Despite the current difficult economic environment, 30% of companies globally cannot find suitable
talent. Faced with this talent mismatch, it is in everybody’s best interests to tap into
underrepresented populations. We don’t seek favors for individuals; we position them as key to our
solutions for clients.
The benefits of Manpower Bereshit are evident to employers, the now employed members of
Ultra-Orthodox communities and the Israeli economy. Employers find a solution to their staffing
needs. Employees gain skills and training that help them enter the workforce. The economy benefits
by having more people enter the labor force and more money circulating.
Employees’ self esteem grows as the result of being employed and by being a contributing member
(rather than a dependent of) society. The employed now spend their own money, which circulates and
impacts their local communities. This wage-earning reduces their need for government assistance.
The total financial impact on the Israeli economy is approximately $45 million per annum ($21
million per year in actual earnings that go into community, plus that amount which goes off
government stipends). This is highly significant given that over 50% of Ultra-Orthodox families live
below the poverty line.
As shown in the Partner and Migdal cases, the program’s impact extends beyond a few people from
this cultural group. As mindsets change (for employees, their new colleagues and employers) this
program has helped remove biases and this group is now attractive to employers. This success must
help break down other types of barriers to previously disadvantaged individuals in this cultural
group and others. This initiative employs practices that are replicable for other cultural groups
requiring workforce integration.
Manpower Bereshit is a separate business unit and a model that accompanies both candidates and
employers through the preparation, training and placement process.
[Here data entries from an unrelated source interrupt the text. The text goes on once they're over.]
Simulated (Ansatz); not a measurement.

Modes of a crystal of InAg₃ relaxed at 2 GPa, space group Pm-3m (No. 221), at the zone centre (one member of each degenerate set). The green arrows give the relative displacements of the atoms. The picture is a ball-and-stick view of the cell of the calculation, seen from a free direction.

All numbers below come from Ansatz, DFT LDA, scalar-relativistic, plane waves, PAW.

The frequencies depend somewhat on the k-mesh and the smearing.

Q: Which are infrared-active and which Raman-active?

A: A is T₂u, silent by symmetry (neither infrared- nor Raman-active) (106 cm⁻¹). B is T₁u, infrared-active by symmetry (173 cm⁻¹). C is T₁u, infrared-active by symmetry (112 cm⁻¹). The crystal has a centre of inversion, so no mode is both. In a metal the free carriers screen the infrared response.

The key to the Manpower Bereshit model is working with employers to accept a group of workers with
unique requirements and then find and coordinate practical accommodations, coupled with thorough
understanding of the Ultra-Orthodox population's social fabric, abilities and cultural needs.
Manpower’s brand and reputation provides us with access to a strong client base. We have a deep
knowledge of their needs.
Manpower Bereshit helps create employer understanding of the potential benefits this solutions
offers. We hold workshops for everyone who will come in contact with the Ultra-Orthodox employees to
explain the advantages of employing them and offer management advice and instruction. We reach
candidates via appropriate advertising, while word-of-mouth referrals are also a very powerful tool
within this cultural group.
The interviewing, selection, training and matching process for Manpower Bereshit is much longer and
deeper than traditional Manpower services. We help employers and employees initially prepare for the
appropriate workplace, practices and environment. We continue support for an extended period after
the placement. Unlike traditional Manpower services, in Manpower Bereshit 80% of placements are
first-time, thus achieving a much larger impact on employees, the community and the economy.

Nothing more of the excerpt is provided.